Immigrant detainees say they have been forced to work for as low as one dollar per day in detention facilities—and some say they never got paid at all, as reported by Jerry Iannelli at Miami New Times. Now, newly revealed internal staff emails seriously strengthen those claims.
The story behind this lawsuit goes back a few years to Raul Novoa, a man originally from Mexico who had been living in Los Angeles on a green card before being held at Adelanto Detention Center in California. In 2017, after being held at the center from 2012 to 2015, Novoa sued GEO Group, alleging that detainees were forced to work for a mere dollar per day. What is the GEO Group, by the way? As covered previously at Daily Kos, it’s an enormous for-profit detention company. GEO makes a ton off of the government each year, to boot.
Novoa’s complaint alleged that in addition to working as janitors, detainees were forced to do laundry, work in kitchens, cut each other’s hair in facility barbershops, and, bizarrely, even do clerical work for the company. If these allegations are true, detainees were basically doing the upkeep of the facility they were being held in. Nina DiSalvo, executive director of Towards Justice, spoke to that idea, telling Mother Jones, “If GEO was absorbing all of the labor costs, its profit would be less.”

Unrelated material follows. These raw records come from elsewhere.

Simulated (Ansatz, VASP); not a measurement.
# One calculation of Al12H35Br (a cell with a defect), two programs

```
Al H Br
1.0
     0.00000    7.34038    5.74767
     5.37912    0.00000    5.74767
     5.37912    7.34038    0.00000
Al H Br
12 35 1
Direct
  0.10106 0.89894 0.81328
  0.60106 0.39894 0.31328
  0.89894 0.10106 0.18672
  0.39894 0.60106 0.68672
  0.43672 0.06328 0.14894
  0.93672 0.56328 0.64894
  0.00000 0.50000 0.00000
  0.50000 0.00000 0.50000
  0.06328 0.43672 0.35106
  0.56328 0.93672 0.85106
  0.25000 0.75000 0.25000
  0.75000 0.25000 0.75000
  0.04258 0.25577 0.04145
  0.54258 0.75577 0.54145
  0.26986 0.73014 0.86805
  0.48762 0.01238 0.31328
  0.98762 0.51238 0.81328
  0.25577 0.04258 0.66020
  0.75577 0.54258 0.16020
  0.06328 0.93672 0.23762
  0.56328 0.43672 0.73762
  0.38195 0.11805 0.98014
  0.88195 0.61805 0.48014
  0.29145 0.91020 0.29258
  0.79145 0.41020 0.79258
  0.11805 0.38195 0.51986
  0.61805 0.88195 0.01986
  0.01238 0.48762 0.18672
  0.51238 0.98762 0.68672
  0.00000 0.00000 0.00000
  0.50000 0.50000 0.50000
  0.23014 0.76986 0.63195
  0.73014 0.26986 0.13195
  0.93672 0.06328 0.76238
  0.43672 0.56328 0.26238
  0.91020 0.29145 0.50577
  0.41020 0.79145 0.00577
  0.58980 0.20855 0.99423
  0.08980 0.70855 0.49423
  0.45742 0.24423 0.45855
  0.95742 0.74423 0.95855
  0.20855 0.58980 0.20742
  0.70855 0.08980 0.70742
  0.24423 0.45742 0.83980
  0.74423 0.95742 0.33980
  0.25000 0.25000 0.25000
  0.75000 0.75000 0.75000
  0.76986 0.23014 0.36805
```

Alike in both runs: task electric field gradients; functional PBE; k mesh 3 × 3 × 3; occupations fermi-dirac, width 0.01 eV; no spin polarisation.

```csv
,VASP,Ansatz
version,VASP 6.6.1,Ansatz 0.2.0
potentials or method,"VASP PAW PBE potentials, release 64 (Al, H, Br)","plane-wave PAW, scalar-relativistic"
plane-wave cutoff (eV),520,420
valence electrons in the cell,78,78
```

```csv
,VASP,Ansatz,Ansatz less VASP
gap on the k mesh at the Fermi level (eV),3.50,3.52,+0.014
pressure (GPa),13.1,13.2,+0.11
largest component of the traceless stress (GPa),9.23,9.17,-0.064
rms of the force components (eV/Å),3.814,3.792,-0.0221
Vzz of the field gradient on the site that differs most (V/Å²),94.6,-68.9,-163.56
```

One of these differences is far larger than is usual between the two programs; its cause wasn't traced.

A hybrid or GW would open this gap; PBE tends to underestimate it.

Novoa also alleges he was served “moldy bread” and “rotten meat,” making the dollar daily wage basically a requirement if he wanted to get his own food. Novoa isn’t alone in these accusations—five other detainees; Abdiaziz Karim, Gagandeep Marhwaha, Ramon Mancia, Jamie Campos Fuentes, and Fernando Munoz Aguilera, have come forward and offered similar statements to the court. Their allegations? Equally horrifying.
One person claims he had to clean maggots and worms out of shower drains. Another stated that he did kitchen work for about 18 cents per hour. The common factor in these new allegations is that these detainees were forced to work at these unethical wages in order to afford necessary hygiene items, like toothpaste, or food. Many say they were never paid for their labor in the end, anyway.
One detail that’s getting a particular amount of attention? As reported by Miami New Times, internal emails from staffers which include complaints that detainees were not scrubbing the facility to their liking. After receiving an email of this nature in May, for example, subordinates reportedly made detainees wax floors, mop, and sweep wings of the detention center.
Ethics aside, why, if true, is this a problem? Immigration detainees are held on civil charges instead of criminal ones. Detainees have not been convicted of crimes. On a basic level, this is what (theoretically) separates the treatment of immigration detainees and incarcerated people. Voluntary work programs, however, are authorized by the federal government. Provided they’re actually voluntary, they’re technically legal.
Novoa, however, says he was coerced into working as a janitor at the facility. He said that if he refused to clean in the facility, his refusal to work would have landed him in solitary confinement. Another detainee claims he was threatened with being transferred to another housing unit at the facility. So even removing the pay factor from the equation, these claims paint a picture where “choice” is essentially a fever-dream.
“If given a meaningful choice, Mr. Novoa would not have worked for $1 per day,” the suit stated. When people are systemically disenfranchised of power and autonomy, choices they’re “offered” are choices only in language, not in the practical world.
What does the company have to say about all of this? GEO passed the buck to ICE. GEO explained that it doesn’t employ the immigrants in question, and thusly doesn’t need to adhere to minimum-wage laws. If GEO doesn’t employ these people, who does? ICE.
“This is not and has never been a program implemented unilaterally by service providers like GEO, and the wage rates associated with this federal government program are stipulated under long-established guidelines set by the United States Congress,” a GEO spokesperson explained to Capital & Main.
And while according to ICE, detainees only need to keep their immediate space clean (no clutter, beds made, and so on), this all circles back to the idea that this “work program” is voluntary. But as discussed above, a work program isn’t “voluntary” if you’re threatened with solitary confinement if you refuse to participate.